By Matt Shaffer
As the senior class of Yale College prepares for its final semester and reflects on the Bright College Years so swiftly gliding by, I have heard one phrase repeated with surprising frequency: "I wish I had done Directed Studies." It's a statement that doesn't accord with the stereotype of Yale seniors as either careerists shaking hands toward Wall Street or activists uninterested in the intellectual foundations of their slogans.
Directed Studies is a full year, freshmen-only Great Books program. The very short, very intense introduction to the Western Canon consists of three courses per semester--one in Literature, Philosophy, and History & Political Thought each. All students together attend lectures by professors like Harold Bloom, Dave Kastan, Donald Kagan, Charles Hill, and others less famous but equally revered by their students. Afterward, students break out into smaller discussion seminars.
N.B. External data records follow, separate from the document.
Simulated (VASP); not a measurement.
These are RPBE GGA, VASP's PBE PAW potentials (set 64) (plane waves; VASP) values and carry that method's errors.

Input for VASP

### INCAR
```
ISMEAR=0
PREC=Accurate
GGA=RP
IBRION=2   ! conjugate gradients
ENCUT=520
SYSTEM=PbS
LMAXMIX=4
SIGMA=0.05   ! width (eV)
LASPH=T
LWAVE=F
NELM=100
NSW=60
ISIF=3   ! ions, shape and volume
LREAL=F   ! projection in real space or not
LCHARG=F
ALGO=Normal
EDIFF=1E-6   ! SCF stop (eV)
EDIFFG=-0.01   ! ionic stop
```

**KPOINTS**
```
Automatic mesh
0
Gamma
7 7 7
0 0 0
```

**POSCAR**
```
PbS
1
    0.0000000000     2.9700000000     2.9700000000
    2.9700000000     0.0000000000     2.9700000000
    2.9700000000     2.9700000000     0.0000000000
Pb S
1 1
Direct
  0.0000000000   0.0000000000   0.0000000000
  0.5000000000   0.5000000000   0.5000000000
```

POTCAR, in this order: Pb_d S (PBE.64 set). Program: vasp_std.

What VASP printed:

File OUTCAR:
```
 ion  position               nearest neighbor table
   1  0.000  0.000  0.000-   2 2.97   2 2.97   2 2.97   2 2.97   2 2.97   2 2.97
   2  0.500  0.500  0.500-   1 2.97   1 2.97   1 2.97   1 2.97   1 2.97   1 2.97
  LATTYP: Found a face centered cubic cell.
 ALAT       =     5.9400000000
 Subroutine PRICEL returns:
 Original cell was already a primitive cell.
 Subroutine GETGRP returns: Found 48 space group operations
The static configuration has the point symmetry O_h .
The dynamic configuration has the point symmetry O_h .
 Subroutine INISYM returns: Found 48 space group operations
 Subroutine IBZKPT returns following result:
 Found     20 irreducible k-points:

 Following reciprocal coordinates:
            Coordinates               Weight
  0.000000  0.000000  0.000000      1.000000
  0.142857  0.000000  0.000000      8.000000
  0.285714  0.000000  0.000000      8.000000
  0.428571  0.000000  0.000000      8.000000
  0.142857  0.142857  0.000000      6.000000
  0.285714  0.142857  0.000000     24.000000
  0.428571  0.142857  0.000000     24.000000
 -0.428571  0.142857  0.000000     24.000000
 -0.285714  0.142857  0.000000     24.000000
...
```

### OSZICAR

The program has a reputation for being demanding, and a quick look at the syllabus shows why. The spring semester in Literature alone includes Don Quijote, War and Peace, Swann in Love, Paradise Lost, Faust, and more. The fall semester in History and Political Thought covers Thucydides' and Herodotus' histories, The Republic, Aristotle's Politics, Livy, Tacitus and Augustine! And both are just one out of three for the semester.
The syllabi change slightly each year, but the most significant canonical works stay. Chronologically, the Literature, Philosophy, and History and Political Thought courses take students from Homer to Eliot and Stevens, from Plato to Nietzsche, and from Thucycides and Arendt.
Some have criticized the program as being overambitious. This spring, for example, students are expected to cover Kant's Critique of Pure Reason in two weeks, all while reading Goethe, Flaubert, Burke and the Federalist Paper for their other classes (and probably, as freshmen, doing a daily foreign language class as well). No doubt, freshmen will not leave the program experts in Kantian epistemology. But they will have the broader framework necessary for further inquiry. The sudden immersion in history's most influential texts makes breaking in to any other field easier and more productive. And many will have fallen in love with some author or some period in intellectual history. A spark will be lit and the remainder of their studies will be better for it.
Despite the difficult and heavy workload, students flock to the program, which must turn away applicants every year. Strong friendships are formed among the students who are sharing the life-changing thrill of reading history's greatest books. At freshman parties, amid Dionysian mirth and slurred speech, one will often hear a group of freshmen debating: "...America today is like what Thucydides said about Athens after Corcyra--words have lost their meaning..."... "...in the digital era, we're losing the art of speech--the written, digital word is no substitute; it's all in the Phaedrus..." .."...just wait until you get to Nietzsche next semester..." All this goes on until dawn arrives, with her rose red fingers, and the conversations yield to sleep.
Less studious freshmen might roll their eyes at the scene, but they don't know what they're missing. Plato claims that the best friendships are based on a shared love of truth. Directed Studies students regularly prove him right.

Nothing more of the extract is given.